# ID2T - Intrusion Detection Dataset Toolkit
A toolkit for injecting synthetic attacks into PCAP files.

## Synopsis
As Intrusion Detection Systems encounter growing importance in the area of network security, the need of high quality network datasets for evaluation against real-world attacks rises.

Comparability of the results must be ensured by use of publicly available datasets. Existing datasets, however, suffer from several disadvantages. Often they do not provide ground trouth, consist of outdated traffic and do not contain any payload because of privacy reasons. Moreover, frequently datasets do not contain latest attacks and missing attack labels make it difficult to identify existing attacks and enable a transparent comparison of Intrusion Detection Systems.

The ID2T application was first proposed in [[1]](#references) and targets the injection of attacks into existing network datasets. At first, it analyzes a given dataset and collects statistics from it. These statistics are stored into a local database. Next, these statistics can be used to define attack parameters for the injection of one or multiple attacks. Finally, the application creates the required attack packets and injects them into the existing file. Resulting in a new PCAP with the injected attacks and a label file indicating the position (timestamps) of the first and last attack packet.

### References
[1] [Cordero, Vasilomanolakis, Milanov et al.: ID2T: a DIY Dataset Creation Toolkit for Intrusion Detection System](https://www.tk.informatik.tu-darmstadt.de/fileadmin/user_upload/Group_TK/filesDownload/Published_Papers/id2t.pdf)

## Getting Started

### Dependencies
ID2T is written using Python 3 and C++ 11. The main logic is programmed in Python whereas performance critical components are programmed in C++11. The C++11 module uses the [Libtins](https://github.com/mfontanini/libtins/) library. The python and c++ modules interact with each other through the [Boost.Python](http://www.boost.org/doc/libs/1_62_0/libs/python/doc/html/index.html) library .

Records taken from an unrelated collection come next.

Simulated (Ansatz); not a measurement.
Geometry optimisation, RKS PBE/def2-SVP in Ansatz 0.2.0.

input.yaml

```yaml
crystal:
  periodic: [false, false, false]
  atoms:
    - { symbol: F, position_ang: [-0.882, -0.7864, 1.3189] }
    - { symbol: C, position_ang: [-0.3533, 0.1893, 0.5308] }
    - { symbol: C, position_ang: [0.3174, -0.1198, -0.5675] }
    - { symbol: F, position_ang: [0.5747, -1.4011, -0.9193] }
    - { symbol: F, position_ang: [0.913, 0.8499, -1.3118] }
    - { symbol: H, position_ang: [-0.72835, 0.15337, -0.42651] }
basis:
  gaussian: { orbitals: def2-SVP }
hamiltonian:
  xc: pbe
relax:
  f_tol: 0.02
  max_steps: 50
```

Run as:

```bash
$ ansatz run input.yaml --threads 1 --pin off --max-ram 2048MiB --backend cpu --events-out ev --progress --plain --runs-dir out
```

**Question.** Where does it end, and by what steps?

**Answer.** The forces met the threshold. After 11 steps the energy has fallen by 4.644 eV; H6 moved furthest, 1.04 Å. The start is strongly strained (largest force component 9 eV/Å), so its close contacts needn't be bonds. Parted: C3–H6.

#### Required C++ Libraries
The following packages/libraries are required to compile the ID2T C++ modules
* ``cmake`` (minimum version 3.5)
    - ubuntu: apt install build-essential cmake
    - arch: pacman -S cmake
* ``boost`` with the ``python`` component (minimum version 1.54)
    - ubuntu: apt install libboost-dev libboost-python.61-dev
    - arch: pacman -S boost boost-libs
* ``libtins`` (minimum version 3.4)
    - ubuntu: apt install libtins-dev
    - arch: (install from AUR, i.e. pacaur -S libtins)
* ``python`` development libraries
    - ubuntu: apt install python3-dev
    - arch: pacman -S python
* ``sqlite`` (minimum version 3.0)
    - ubuntu: apt install sqlite3
    - arch: pacman -S sqlite

#### Required Python Packages
The following packages are required to run ID2T. Install the packages with your preferred package manager. For example, use ``sudo pip install <packagename>``.
* ``scapy`` (make sure its the python3 version)
* ``lea``

#### Notes on the Minimum Package Versions
The minimum version stated in the previous requirements are the versions we have used in the development of ID2T. Other (older) versions might also work; however, we cannot guarantee nor support them. Furthermore, some compilation scripts would need to be manually modified to accommodate these older versions.


### Compilation and Installation
Clone the repository to get started:
``git clone https://git.tk.informatik.tu-darmstadt.de/SPIN/ID2T-toolkit``

After cloning the repository, initialize its submodules with
    git submodule init
    git submodule update

Build the C++ modules and create the ID2T executable:
``./build.sh``

Run ID2T with the command ``./id2t``.

## Usage examples
In this section, we provide examples on how ID2T is used.

### Injecting an attack into an existing dataset
In the following we inject the _PortscanAttack_ into the dataset *pcap_capture.pcap*:

`` ./CLI.py -i /home/user/pcap_capture.pcap -a PortscanAttack ip.src=10.192.168.178.2 mac.src=32-08-24-DC-8D-27 inject.at-timestamp=1476301843 ``

__Explanation__: The parameter ``-i/--input`` takes the path to the PCAP file. This triggers the statistics calculation of the file. After the calculation, the statistics are stored into a SQLite database. If the statistics were already computed in an earlier run, the data is retrieved from the generated database. This saves time as the calculation of the statistics may take long time - depending on the PCAP file size.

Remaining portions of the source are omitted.